Researchers have documented that South Africa is afflicted by widespread food insecurity and hunger in both urban and rural areas. While, in aggregate, the country has enough resources to feed all of its inhabitants, one out of two households is at risk of hunger; almost 16% of South Africans consume less than adequate energy to meet their needs; and about 22% of children under nine years of age are stunted. These statistics indicate that many South Africans live in a state of chronic malnutrition.
In response, several entities within the government, civil society, and private sector have embarked on efforts to document and find solutions to the problem. Food insecurity was high on the agenda leading up to the 2008 national elections. This emphasis on food in policy dialogue was further supported by initiatives at institutions such as the Development Bank of Southern Africa and the Human Sciences Research Council, which focused explicitly on the challenges of measuring and monitoring food security.
Sustainable Food Security
Since 2009, Reos Johannesburg has been a partner in and service provider to the Southern Africa Food Lab (SAFL), a multi-stakeholder initiative that brings together diverse players in the regional food system to identify and pilot innovative means to achieve long-term, sustainable food security. Participants from NGOs, the Department of Agriculture, food retailers, producers, and donors took part in a meeting in February 2009, where they agreed that better collaboration was essential within and between sectors on food security matters. This workshop led to the establishment of a steering group and a plan to implement a year-long Change Lab process, inspired by methodologies implemented in a range of similar initiatives, including the Sustainable Food Lab. Toward the end of 2009, GTZ (now GIZ), the German development aid agency, committed to fund a project, and Reos Partners was contracted to facilitate the process.
The convening phase took place in 2010. It involved in-depth interviews with approximately 30 members from different sectors of the food chain (primarily within South Africa, but including neighbouring countries) to develop a deep understanding of the issues as seen by the key stakeholders. The convenors ultimately identified approximately 50 leaders who would became members of the Change Lab team. In phase two later that year, participants moved into experiencing the system together through learning journeys and innovation workshops, coming to a shared understanding of where challenges lie and what is needed to address those challenges together.
Phase three kicked off in earnest at the end of 2010 and early 2011, with participants working jointly to implement innovative solutions. Currently, innovation teams are working on the following themes:
• Small Producers (and Alternative Supply Chains)
• National Conversation on the Food System
• Integrating Food Security into Urban Planning
• Bottom of the Pyramid Approaches (Meeting the Needs of the Poorest)
In 2011, the Food Security Initiative at Stellenbosch University, which is now the convener of the SAFL, received funding from the National Research Foundation for a multi-year project on “Social Learning for Sustainable Food Systems.” The grant will cover some of the SAFL’s operational costs and fund scholarships for graduate students to study the impact of this type of work.
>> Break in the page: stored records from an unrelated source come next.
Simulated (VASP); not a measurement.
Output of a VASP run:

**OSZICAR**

Southern Africa Food Lab Initiatives
Since the Southern Africa Food Lab began, the issue of small-farmer engagement in the local food system has repeatedly emerged as a core theme. As a result of the work of one of the Lab innovation teams on this issue, the SAFL is joining forces with the Institute for Poverty, Land and Agrarian Studies at the University of the Western Cape on an action research and social dialogue project. With the support of the Ford and Mellon Foundations, this project seeks to identify viable, equitable, and scalable approaches to private-sector support for commercial smallholder farming in South Africa.
In collaboration with the South African Human Rights Commission, the SAFL is also taking forward an innovation team initiative to hold a “National Conversation on Food.” The Commission’s mandate is to look at the status of a range of human rights issues in the country. In this instance, it is piloting the Lab’s methodology and approach to help move its usual hearing format to a more action-oriented approach. SAFL members are part of a Section 5 committee that is working to plan and implement the National Conversation on Food in late 2012.
In addition to these activities, the SAFL will continue to host forums, learning journeys, and workshops for all the innovation teams during 2012, and will convene an annual meeting of the Lab later in the year.